Common Thread searches out overlooked communities, organizations, and people, then helps turn cultural memory, place, and lived experience into songs, films, poetry, and shared public witness.

We Outside is where the catalog becomes theater: songs taking shape as story, movement, and live experience.

People in Sync helps songs from the commons move into film, television, documentary, and visual media.

Together, these initiatives form a relational infrastructure for artists, songs, stories, and cultural work that carry weight beyond the market.

WHY WE EXIST

Some artists carry more than songs.

They carry memory. Grief. Joy. Protest. Prayer. Cultural intelligence. Moral imagination. The commercial music industry does not always know what to do with that kind of weight. Institutions are often not ready for it either. So the work gets pushed to the side, softened for easier consumption, or disappears before it has a chance to take root.

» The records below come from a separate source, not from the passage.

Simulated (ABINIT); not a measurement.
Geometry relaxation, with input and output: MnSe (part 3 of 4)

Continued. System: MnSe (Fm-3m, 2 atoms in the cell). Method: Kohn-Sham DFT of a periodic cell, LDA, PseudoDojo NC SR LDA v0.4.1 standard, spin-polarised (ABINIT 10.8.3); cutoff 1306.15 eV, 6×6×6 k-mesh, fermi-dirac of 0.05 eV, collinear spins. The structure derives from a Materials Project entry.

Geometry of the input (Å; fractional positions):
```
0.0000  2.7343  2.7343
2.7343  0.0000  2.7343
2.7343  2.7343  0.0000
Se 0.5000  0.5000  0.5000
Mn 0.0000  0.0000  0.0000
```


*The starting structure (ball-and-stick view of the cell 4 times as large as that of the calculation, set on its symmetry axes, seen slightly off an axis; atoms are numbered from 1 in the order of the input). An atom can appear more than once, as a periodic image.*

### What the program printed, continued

Common People exists to interrupt that pattern.

We pay attention at the margins. We listen before we move. We build relationships before we build projects. We notice what is alive in people and help create enough structure for the work to move through the world without losing its integrity.

We also believe clarity is a form of care. We try to put clarity where confusion usually lives — not to make relationships feel contractual, but to protect the ease, trust, and goodness creative work needs in order to flourish.

That is why we care more about depth than scale, more about trust than visibility, and more about continuity than trend.

When culture stops carrying memory, movements keep starting over.

NOT EXTRACTION

We are not building a feeder system. We are not building a closed group to join or leave.

We are building a home where artists, songs, and stories can grow without being separated from the relationships and communities that shaped them.

Artists are not raw material for someone else’s pipeline. They come with histories, loyalties, communities, and existing commitments. Visibility can open doors, but it can also attract systems eager to absorb what is already alive without honoring the people and places that made it possible.

The goal is not extraction. The goal is cultivation: helping overlooked work take root, travel well, and remain connected to the integrity of the people and communities behind it.

BIPOC-LED. BIPOC-FORMED.

Common People has been shaped from the beginning by BIPOC imagination, leadership, sound, and lived experience. Marginalized voices are not being added to the work for representation. They are the work — the voices, histories, sounds, theologies, and communities at its center. We are not pursuing a multicultural aesthetic. We are helping build toward a more just world. Those are not the same thing.

WHAT WE RESIST

We resist gimmicks, clichés, and the pressure to sand off the weight of the work so it travels more easily.

From the beginning, we have avoided quick visibility, cheap momentum, and the kind of polish that makes something look ready before it is true. Reach matters, but this kind of work requires time, trust, and the willingness to move slowly enough for the work to stay real.

We are not hostile to existing systems. We simply know that some work needs another kind of home.

Nine years. No organizational debt. No shortcuts.

WHAT WE HAVE BUILT

Over the past nine years, this work has quietly become larger than we could have planned. Across the Common People ecosystem, more than 800 songs have been written, and more than 150 original masters and music videos have been created.

Those songs have found their way into stages, justice organizations, civic gatherings, universities, museums, and churches — from the de Young Museum in San Francisco to Riverside Church in Harlem, from the University of Pennsylvania to Nashville’s Juneteenth celebration, from the International Black Theatre Festival in Winston-Salem to Festival of Nations in St. Louis.

We have been commissioned to write songs for The King Center, The Carter Center, and a wide circle of justice organizations. Along the way, we have worked with songwriters, artists, poets, producers, filmmakers, theologians, pastors, thought leaders, and movement leaders across the country.

None of this has happened through a rigid master plan. It has happened through relationships, trust, invitation, timing, and the slow discovery that the work keeps finding rooms where it belongs. Songs do not move by hype alone. They move through shared rooms, friendship, trust, and people carrying one another’s work because something in it has become part of them.

WHO WE ARE

We are an ecosystem, not a company.
A commons, not a brand.

Songwriters, singers, poets, producers, filmmakers, theologians, pastors, organizers, storytellers, and justice leaders all hold different parts of the work.

The commitment is shared: to nurture art born in the margins and help it move through the world without losing its soul.